A meteorite maelstrom that pummeled Earth and pocked the moon with craters billions of years ago may have had a silver lining — and linings made of other metals, too.
New evidence from old rocks suggests that many of the precious metals mined today were delivered to the planet by a bombardment of stony meteorites called chondrites that lasted for hundreds of millions of years.
“Adding a tiny amount of chondritic material could explain where many present-day metals came from,” says Matthias Willbold, a geochemist at the University of Bristol in England whose team reports the new findings in the Sept. 8 Nature.
The abundance of heavy metals near Earth’s surface has long puzzled scientists. Within 50 million years of the planet’s formation, much of its iron sank to the middle to form the core. Silver, platinum and some other precious metals followed, according to laboratory experiments that recreate this partitioning. These elements moved beyond the reach of human tools, leaving the mantle outside the core barren.
Searching for a source that could have later replenished these metals, Willbold and colleagues turned to some of the oldest known rocks on the planet’s surface. The 3.8-billion-year-old Isua greenstone belt, found in West Greenland, probably formed from melted bits of mantle that date to just after the creation of the Earth’s core but before the massive influx of meteorites that geologists call the late heavy bombardment.
The researchers focused on different forms, known as isotopes, of the metal tungsten in the rocks. When the core formed, it swallowed up most of this metal. But a short-lived element called hafnium left behind in the mantle quickly broke down into a lighter isotope, tungsten-182.
Compared with the Greenland specimens, newer rocks from Hawaii, Iceland and the Canary Islands that formed after the bombardment contain slightly lower ratios of light tungsten to standard tungsten, the team found. Detecting this tiny difference, a mere 13 parts per million, was so difficult that a previous attempt in another laboratory got it wrong.
“They have done a hell of a job,” says Ronny Schönberg, an isotope geochemist at the University of Tübingen in Germany. “This measurement pushes the boundaries for isotope testing.”
Chondritic meteorites don’t have much tungsten-182 compared with the Earth’s mantle, so a veneer of primitive meteorites mixed into the mantle over geologic timescales could have diluted the younger rocks. The amount of incoming material needed to explain the tungsten discrepancy — about 0.5 percent of the Earth’s mass — would also bring enough metals like silver and platinum to the planet to account for the quantities observed today, says Willbold.

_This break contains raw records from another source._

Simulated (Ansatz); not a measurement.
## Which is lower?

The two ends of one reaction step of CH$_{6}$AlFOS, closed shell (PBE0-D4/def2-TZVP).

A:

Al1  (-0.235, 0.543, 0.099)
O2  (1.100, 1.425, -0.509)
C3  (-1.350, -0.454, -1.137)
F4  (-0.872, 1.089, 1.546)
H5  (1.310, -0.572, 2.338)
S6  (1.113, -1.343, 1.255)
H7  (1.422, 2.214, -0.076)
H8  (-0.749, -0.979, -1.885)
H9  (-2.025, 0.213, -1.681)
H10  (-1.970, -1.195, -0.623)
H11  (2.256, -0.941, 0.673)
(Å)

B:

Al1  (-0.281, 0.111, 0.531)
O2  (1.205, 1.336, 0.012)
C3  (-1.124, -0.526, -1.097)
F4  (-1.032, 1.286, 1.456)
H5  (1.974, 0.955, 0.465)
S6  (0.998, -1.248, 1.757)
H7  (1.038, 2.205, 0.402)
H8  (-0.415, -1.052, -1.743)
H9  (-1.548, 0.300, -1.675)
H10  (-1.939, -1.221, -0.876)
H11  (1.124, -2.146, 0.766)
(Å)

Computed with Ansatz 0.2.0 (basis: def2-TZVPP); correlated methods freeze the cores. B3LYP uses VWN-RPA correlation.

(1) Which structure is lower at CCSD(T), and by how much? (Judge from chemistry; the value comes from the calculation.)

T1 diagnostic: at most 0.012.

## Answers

But other recently discovered isotope anomalies may prove difficult to explain with the meteorite interpretation. A second team of scientists found that rocks from the Baltic Sea that formed after the bombardment contain isotope ratios similar to those in the Isua belt. And 3.5 billion-year-old rocks from South Africa that should be enriched with the lighter isotope are not.
“The scenario that the Bristol group is referring to isn’t the only scenario that could generate tungsten anomalies,” says Mathieu Touboul, an isotope geochemist at the University of Maryland in College Park, who presented the Baltic Sea results August 18 at the Goldschmidt Conference in Prague.
Touboul and other researchers suggest that processes hidden deep in the Earth may be stirring the pot. Pockets of material leftover from Earth’s infancy, he says, could be slowly remixing, feeding material into the mantle and perhaps explaining the patchiness of the anomalies now rising the surface.